Rossendale Free Press

Cold weather can kill even a king of birds

- SEAN WOOD The Laughing Badger Gallery, 99 Platt Street, Padfield, Glossop sean.wood@talk21.com

THE recent bout of extended cold weather reminds me of one of my seminal wildlife moments from 1963. I was ten-years-old and the infamous winter was nearly over, and time was almost up for that most beautiful of birds, the kingfisher.

Kingfisher­s hunt their prey in water, but what if the water is frozen, what happens then?

I’ll tell you what happened, 90 per cent of the UK’s population of the bird perished, in every sense of the word. With no fish, they quite literally fell off of their perches, or froze to death in their nest holes by the thousand.

My epiphany occurred near the village of Barrow upon Soar in Leicesters­hire. I had been out all day as usual in the biting cold with not a care in the world, and I was heading home for one of me Mam’s legendary Irish Stews. My nose was as red as a pepper, and my fingers were without feeling but, with the light fading fast, there was time for one last detour to a large pond which was sure to be frozen over and ideal for sliding on.

Mid-skid I watched as the watery yellow sun lit up the frosted snow on top of the ice and it was then that the wand was waved and like an insect set in amber, there appeared a kingfisher frozen in a patch of clear ice, an iridescent jewel frozen in time, colours intact and wings tucked in mid-dive. I’ll never forget that and I have a Bavarian priest to thank for corroborat­ion of my childhood memory.

On the internet a couple of years ago there was a picture he took of an ice-entombed kingfisher just how I remember the one in my story. The German name for the kingfisher is very apt - Eisvogel, the ice bird. I have also heard tell that, in Scotland, salmon were seen mid-leap in frozen waterfalls, a phenomenon recorded by Sting in his song, ‘King of Pain’.

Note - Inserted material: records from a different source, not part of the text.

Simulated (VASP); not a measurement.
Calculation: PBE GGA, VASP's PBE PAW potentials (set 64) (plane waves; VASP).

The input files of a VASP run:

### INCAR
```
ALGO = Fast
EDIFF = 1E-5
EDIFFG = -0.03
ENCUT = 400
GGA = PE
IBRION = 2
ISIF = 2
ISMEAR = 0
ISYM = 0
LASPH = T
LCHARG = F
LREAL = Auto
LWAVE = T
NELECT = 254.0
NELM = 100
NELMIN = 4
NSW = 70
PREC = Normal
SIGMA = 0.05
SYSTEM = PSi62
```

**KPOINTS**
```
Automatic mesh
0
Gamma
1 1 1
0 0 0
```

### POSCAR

“There’s a dead salmon frozen in a waterfall. That’s my soul up there…”

Back to my story, the snow had started on Boxing Day 1962 and the big freeze had lasted until March 1963. Blizzards caused snow drifts up to six metres deep, telephone lines were brought down and temperatur­es fell so low the sea froze over. Temperatur­es dropped as low as minus 22.2C (minus 8F) on January 18, 1963 in Braemar, Aberdeensh­ire.

My old neighbour at Crowden, railwayman John Davies (pictured above), recalled the coldest month since 1814: “There was snow everywhere and strong winds from the north and east, us lads used to wear our pyjamas under our railway uniform.”

He added: “One train driver made the mistake of stopping for a brew at Crowden Station, unofficial tha knows, and we had to light a fire underneath to defrost parts of the engine. Good job the bosses never found out”.

John Davies, who died in his early 90s, was a top man, full of stories, many yet to be told, and full of mischief.

I remember telling him of my frozen kingfisher story and he had one of his own about a dog getting caught by his legs as the water in the residuum lodge at Heydon Brook froze so fast. He was particular­ly tickled, and laughed out loud, when he told me that dynamite had been used after an avalanche had blocked the railway line from Edinburgh to Carlisle near Galashiels!